Weak operator topology and matrix representation

Question

For simplicity let $H$ be the separable Hilbert space and $(e_i)_i$ be a fixed orthonormal basis. Weak operator topology on $B(H)$ is usually defined using seminorms $|(Tu,v)|$ where $u,v$ are vectors in $H$. Let us denote $\mathcal{T}$ the topology induced by the seminorms $|(Te_i,e_j)|$. I believe this is also the topology induced by all $|(Tu,v)|$ where $u,v$ are finite linear combination of $e_i$'s. What is the relation between $\mathcal{T}$ and WOT? Do they agree on norm bounded sets? I guess yes because

$||(Tu,v)|-|(Tu_0,v_0)||\leq|(Tu,v)-(Tu_0,v_0)|=|(Tu-Tu_0,v)+(Tu_0,v-v_0)|$

$\leq||T||\cdot||u-u_0||\cdot||v||+||T||\cdot||u_0||\cdot||v-v_0||$

So for any fixed $u,v$ and $\epsilon>0$, if $u_0,v_0\in \text{span}\{e_i\mid i\in\mathbb{N}\}$ are close enough to $u,v$ and there is a uniform bound on $||T||$, then $|(Tu_0,v_0)|\leq \epsilon$ implies $|(Tu,v)|\leq 2\epsilon$.
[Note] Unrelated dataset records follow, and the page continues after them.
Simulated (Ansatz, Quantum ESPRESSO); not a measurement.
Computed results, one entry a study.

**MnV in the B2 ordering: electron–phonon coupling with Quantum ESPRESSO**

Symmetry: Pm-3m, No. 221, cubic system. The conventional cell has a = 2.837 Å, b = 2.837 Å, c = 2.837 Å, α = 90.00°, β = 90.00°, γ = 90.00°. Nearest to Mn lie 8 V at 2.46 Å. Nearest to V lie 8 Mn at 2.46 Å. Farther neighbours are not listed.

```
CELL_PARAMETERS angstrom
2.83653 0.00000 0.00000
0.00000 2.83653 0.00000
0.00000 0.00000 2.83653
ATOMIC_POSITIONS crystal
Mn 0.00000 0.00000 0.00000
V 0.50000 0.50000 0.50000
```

Now since we fix a basis $(e_i)_i$ we can regard operators as infinite matrices and $(Te_i,e_j)$ is the $j,i$-th entry. Therefore if the above calculation is correct then on bounded sets WOT can be viewed as “entrywise convergence topology”. This looks more comfortable and intuitive for me, for example it becomes even clearer that unit ball is compact because we can view it as a subspace of $[-1,1]^{\mathbb{N}^2}$ (I found that I don't know how to argue it is a closed subspace without using the fact that it is same as WOT). Similarly strong operator topology may be viewed as “columnwise convergence topology”.

Answer 1

The answer is no. Although $\mathcal T$ coincides with the WOT on bounded sets, as observed by the OP, these topologies do not coincide over the whole of $B(H)$.

One very nice point of view from which to understand this question is the theory of duality. Suppose $B$ is a complex vector space (I am using the letter $B$ here because the application will be for $B=B(H)$). Suppose also we are given a set $\Phi $ of linear functionals on $B$.

One may then define a topology $\mathcal T$ on $B$ using the seminorms $$ T\in B\mapsto |\varphi (T)|\in \mathbb R, $$ for every $\varphi $ in $\Phi $.

It is evident that every $\varphi $ in $\Phi $ is $\mathcal T$-continuous and hence also every linear combination of functionals in $\Phi $.

The key fact is that nothing else is continuous! In other words, the topological dual of $(B,\mathcal T)$ is precisely the linear span of $\Phi $ within the algebraic dual of $B$.

Taking $B=B(H)$ and $\Phi $ the set of linear functionals of the form $$ T\in B(H)\mapsto \langle Te_i, e_j\rangle , \tag{1} $$ we may ask whether or not a linear functional of the form $$ T\in B(H)\mapsto \langle Tu, v\rangle , \tag {2} $$ is $\mathcal T$-continuous, for given vectors $u$ and $v$ in $H$.

The answer will be negative if $u$ and $v$ are infinite linear combinations of basis elements since one may easily prove that (2) is not a finite linear combination of functionals as in (1).